By Peter Slevin
Washington Post Staff Writer
Sunday, August 16, 2009
CHICAGO -- Internet radio host Hal Turner disliked how three federal judges rejected the National Rifle Association's attempt to overturn a pair of handgun bans.
"Let me be the first to say this plainly: These Judges deserve to be killed," Turner wrote on his blog on June 2, according to the FBI. "Their blood will replenish the tree of liberty. A small price to pay to assure freedom for millions."
The next day, Turner posted photographs of the appellate judges and a map showing the Chicago courthouse where they work, noting the placement of "anti-truck bomb barriers." When an FBI agent appeared at the door of his New Jersey home, Turner said he meant no harm.
He is now behind bars awaiting trial, accused of threatening the judges and deemed by a U.S. magistrate as too dangerous to be free.
Turner's case is likely to test the limits of political speech at a time when incendiary talk is proliferating on broadcast outlets and the Internet, from the microphones of well-known commentators to the keyboards of anonymous netizens. President Obama has been depicted as a Nazi and slain Kansas abortion doctor George Tiller as "Tiller the killer." On guns and abortion, war and torture, taxes and now health care, the commentary feeds off pools of anger that ebb and flow with the zeitgeist.

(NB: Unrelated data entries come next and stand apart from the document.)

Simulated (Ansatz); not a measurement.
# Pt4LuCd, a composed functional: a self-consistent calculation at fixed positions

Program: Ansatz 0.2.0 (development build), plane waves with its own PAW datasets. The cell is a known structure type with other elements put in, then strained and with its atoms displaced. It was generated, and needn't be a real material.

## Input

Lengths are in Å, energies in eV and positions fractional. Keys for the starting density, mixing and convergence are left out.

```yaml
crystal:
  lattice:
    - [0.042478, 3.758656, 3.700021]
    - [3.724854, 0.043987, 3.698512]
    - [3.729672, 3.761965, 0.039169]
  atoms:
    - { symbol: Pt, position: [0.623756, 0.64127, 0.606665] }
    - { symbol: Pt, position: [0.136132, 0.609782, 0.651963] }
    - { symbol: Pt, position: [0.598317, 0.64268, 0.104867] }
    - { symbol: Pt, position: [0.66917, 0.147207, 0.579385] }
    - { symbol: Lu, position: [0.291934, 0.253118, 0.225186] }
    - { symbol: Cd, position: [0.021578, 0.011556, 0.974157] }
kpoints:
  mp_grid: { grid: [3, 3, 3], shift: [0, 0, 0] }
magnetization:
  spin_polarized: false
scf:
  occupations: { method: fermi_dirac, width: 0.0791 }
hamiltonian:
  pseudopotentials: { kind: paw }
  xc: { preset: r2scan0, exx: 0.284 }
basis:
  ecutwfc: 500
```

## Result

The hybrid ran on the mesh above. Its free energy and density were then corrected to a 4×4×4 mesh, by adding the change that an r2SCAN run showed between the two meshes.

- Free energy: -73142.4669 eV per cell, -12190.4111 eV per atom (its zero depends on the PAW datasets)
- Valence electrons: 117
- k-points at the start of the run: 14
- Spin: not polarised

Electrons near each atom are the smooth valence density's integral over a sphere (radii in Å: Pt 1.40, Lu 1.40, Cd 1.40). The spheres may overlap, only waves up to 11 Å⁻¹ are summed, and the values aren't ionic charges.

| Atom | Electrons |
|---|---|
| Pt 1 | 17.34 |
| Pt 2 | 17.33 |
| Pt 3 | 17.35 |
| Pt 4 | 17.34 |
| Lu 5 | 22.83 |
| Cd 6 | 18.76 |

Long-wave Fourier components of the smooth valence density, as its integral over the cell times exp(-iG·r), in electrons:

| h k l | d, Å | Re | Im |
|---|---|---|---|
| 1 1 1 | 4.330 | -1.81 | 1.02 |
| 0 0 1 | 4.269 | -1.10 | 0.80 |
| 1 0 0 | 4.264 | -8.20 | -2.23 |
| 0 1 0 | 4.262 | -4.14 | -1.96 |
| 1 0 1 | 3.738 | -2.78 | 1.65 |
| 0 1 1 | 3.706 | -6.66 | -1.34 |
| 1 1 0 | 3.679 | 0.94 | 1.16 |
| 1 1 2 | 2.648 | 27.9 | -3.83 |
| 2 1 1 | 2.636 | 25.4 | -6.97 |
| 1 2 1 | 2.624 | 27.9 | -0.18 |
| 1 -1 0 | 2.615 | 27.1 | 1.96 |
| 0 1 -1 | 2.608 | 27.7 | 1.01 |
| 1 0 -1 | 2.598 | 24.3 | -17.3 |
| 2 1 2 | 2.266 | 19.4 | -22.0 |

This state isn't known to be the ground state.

Mark Potok, an editor at the Southern Poverty Law Center who tracks extremists and hate speech, says he thinks "political speech has gotten rougher in the last six months."
While federal authorities moved swiftly to stop Turner, scholars note that the line between free speech and criminality is a fine one.
Turner's attorney said the prosecutors overreacted.
"He gave an opinion. He did not say go out and kill," defense attorney Michael Orozco said last week after unsuccessfully seeking bail. "This is political hyperbole, nothing more. He's a shock jock."
That is not how U.S. Attorney Patrick J. Fitzgerald and his prosecutors see the case. They charged Turner, a blogger admired by white supremacists, with threatening the lives of three judges on the U.S. Court of Appeals for the 7th Circuit: Frank Easterbrook, Richard Posner and William Bauer.
Threats against federal judges are taken particularly seriously here: The husband and mother of U.S. District Judge Joan H. Lefkow were slain in February 2005 by a disgruntled plaintiff. He hid in a closet in Lefkow's home, waiting for the judge to return home, but her husband found him first.
Turner, 47, was first charged in June by Connecticut's Capitol Police with inciting injury after he urged residents to "take up arms" against two state legislators and an ethics official when the lawmakers introduced a bill to give lay members of Roman Catholic churches more control over their parishes' finances.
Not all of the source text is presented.